Review: Baghdad Texas

Although Baghdad Texas doesn’t really work as an allegory on border diplomacy and war, its imagination is both honest and authentic.

Baghdad Texas

Baghdad Texas begins as a congenial xeno-fantasy by director David H. Hickey: a Middle Eastern dictator lands at the U.S.-Mexico border inadvertently after a plane crash and is eventually led to the American side by a group of well-meaning Mexicans en route to illegal alien-ness, only to be run over by a group of redneck drunk drivers who end up taking him to their ranch. After realizing the dictator is not just another “wetback,” the cowboys devise a plan to turn the dictator to the F.B.I. in the most profitable way while their Mexican housekeeper (scene-stealer Melinda Renna) develops a linguistically challenged relationship with the Arab man.

The first several minutes of Baghdad Texas are so visually uncommitted to special-effects seamlessness (the plane crash has the realistic believability of Méliès’s rocket to the moon) that they announce the hard-to-describe quirkiness of the film’s mood and form, which has echoes of Roy Adersson’s Songs from the Second Floor. Although Hickey’s film soon becomes less interested in obscuring its narrative than in unfolding its plot, its intentions remain, refreshingly, never quite clear.

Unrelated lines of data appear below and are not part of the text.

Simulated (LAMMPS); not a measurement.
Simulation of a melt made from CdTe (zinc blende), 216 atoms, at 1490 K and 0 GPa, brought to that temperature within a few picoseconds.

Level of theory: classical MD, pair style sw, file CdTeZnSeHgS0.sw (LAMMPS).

Baghdad Texas is often bracketed by interesting and unexpected asides, rendered all the more moody by Booka Michel’s excellent music tracks. For instance, when one of the rednecks is driving through dirt roads with the bound and gagged dictator in the back of his pickup truck, attempting to extort as much self-serving glory and as many dollars as possible out of the so-called citizen’s arrest, we are granted a cutaway whose function feels solely atmospheric: two just-off-the-bed lovers, wearing nothing but towels and their underwear, stepping outside their home to grab a cigarette in a car. Who are these lovers and why are we permitted the quick pit stop to look at them? They are so happy in their post-coital laziness it drives the Texan Minute Man to yell out “Whore!” for no one to hear. Then he keeps zipping along the road and the film reverts back to more conventional cinematic intelligibility.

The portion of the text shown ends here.